According to a particularly advantageous idea of the invention, it is provided that a preliminary stage of the at least one reinforcement element is introduced into the semi-finished product during the production of the tubular metallic semi-finished product before the hydroforming. This embodiment of the invention advantageously means that no separate work step is necessary to introduce a corresponding reinforcing element into the semi-finished product after internal high-pressure forming in order to complete the profile component to be produced.
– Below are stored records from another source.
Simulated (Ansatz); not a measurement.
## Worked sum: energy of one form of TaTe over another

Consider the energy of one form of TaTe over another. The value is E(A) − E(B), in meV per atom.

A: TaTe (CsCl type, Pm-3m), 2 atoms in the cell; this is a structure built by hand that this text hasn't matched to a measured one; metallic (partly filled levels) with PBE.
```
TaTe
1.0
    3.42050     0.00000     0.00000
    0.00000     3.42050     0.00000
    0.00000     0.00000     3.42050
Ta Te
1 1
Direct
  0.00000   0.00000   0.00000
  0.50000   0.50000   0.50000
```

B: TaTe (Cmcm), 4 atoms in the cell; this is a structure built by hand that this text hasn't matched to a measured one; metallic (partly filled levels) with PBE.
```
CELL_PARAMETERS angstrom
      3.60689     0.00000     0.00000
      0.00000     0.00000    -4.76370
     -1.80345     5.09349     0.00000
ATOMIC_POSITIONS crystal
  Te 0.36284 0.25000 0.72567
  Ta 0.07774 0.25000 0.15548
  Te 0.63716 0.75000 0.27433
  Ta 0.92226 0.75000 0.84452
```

It has proven to be particularly advantageous here if the semi-finished product, together with the preliminary stage of the at least one reinforcement element, is produced by means of roll forming and subsequent welding. According to this idea of the invention, a flat metal sheet can be formed by rolling in such a way that the semi-finished product is present as a hollow profile component in which a reinforcing element—for example in the form of a web or a hollow chamber inside the semi-finished product—is already present. In order to finally achieve a tubular semi-finished product, the ends of the starting sheet metal must be welded to the formed walls of the semi-finished product in such a way that it assumes its tubular shape.

It is particularly advantageous that the preliminary stage of the at least one reinforcement element is formed as at least one bar element bent perpendicularly to the longitudinal extension of the semi-finished product, the bending of this bar element being reduced or eliminated during the hydroforming of the semi-finished product. This embodiment of the invention is particularly advantageous since the reinforcing element does not experience any internal elongation during internal high-pressure forming of the semi-finished product, which is associated with an expansion of the tubular cross-section of the semi-finished product, but is simply stretched by reducing the bending.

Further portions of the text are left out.